BOSTON - Boston residents will get their first chance on Wednesday to see how Olympic organizers would handle the 2024 Summer Games if they are awarded to the Massachusetts city.
Local bid organizers are planning a public encore on Wednesday for the presentation that won over the U.S. Olympic Committee last month. The privately run Boston bid committee is also planning to release many of the documents that detail how the games would be staged and financed.
Later Wednesday, the group will hold the first meeting of its Citizen's Advisory Group.
Boston beat out bids from San Francisco, Los Angeles and Washington, D.C., earlier this month to be selected as the U.S. nominee for the 2024 Games. The city now goes up against potential bids from Rome, Paris, and Berlin or Hamburg, Germany, among others. The IOC will make its decision in 2017.

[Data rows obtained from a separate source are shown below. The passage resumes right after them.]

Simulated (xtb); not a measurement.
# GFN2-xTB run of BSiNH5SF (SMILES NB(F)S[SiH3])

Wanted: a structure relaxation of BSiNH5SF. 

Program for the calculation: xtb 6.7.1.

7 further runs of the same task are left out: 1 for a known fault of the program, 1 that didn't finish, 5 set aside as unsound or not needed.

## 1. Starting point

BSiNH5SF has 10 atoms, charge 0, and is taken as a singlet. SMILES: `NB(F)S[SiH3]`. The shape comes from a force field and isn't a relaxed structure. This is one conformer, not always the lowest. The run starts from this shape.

Boston has promised a walkable, sustainable games that would take advantage of facilities and fundraising at the area's 100 colleges and universities and require no public funding. But very little of the bid information has been made public so far.
Doubters cite recent cost explosions at the Sochi and Beijing Games and say the Olympics is a bad deal for the city. The group No Boston Olympics has complained that the bidding has been conducted in secret and called for all of the bid information to be released.
"They still seem to be taking their orders from the USOC,"said Chris Dempsey, one of the group's founders, calling for all of the documents that were signed by the mayor and submitted to the USOC to be made public. "Releasing just a partial set doesn't exactly reassure the public that this bid is good for the citizens who live here."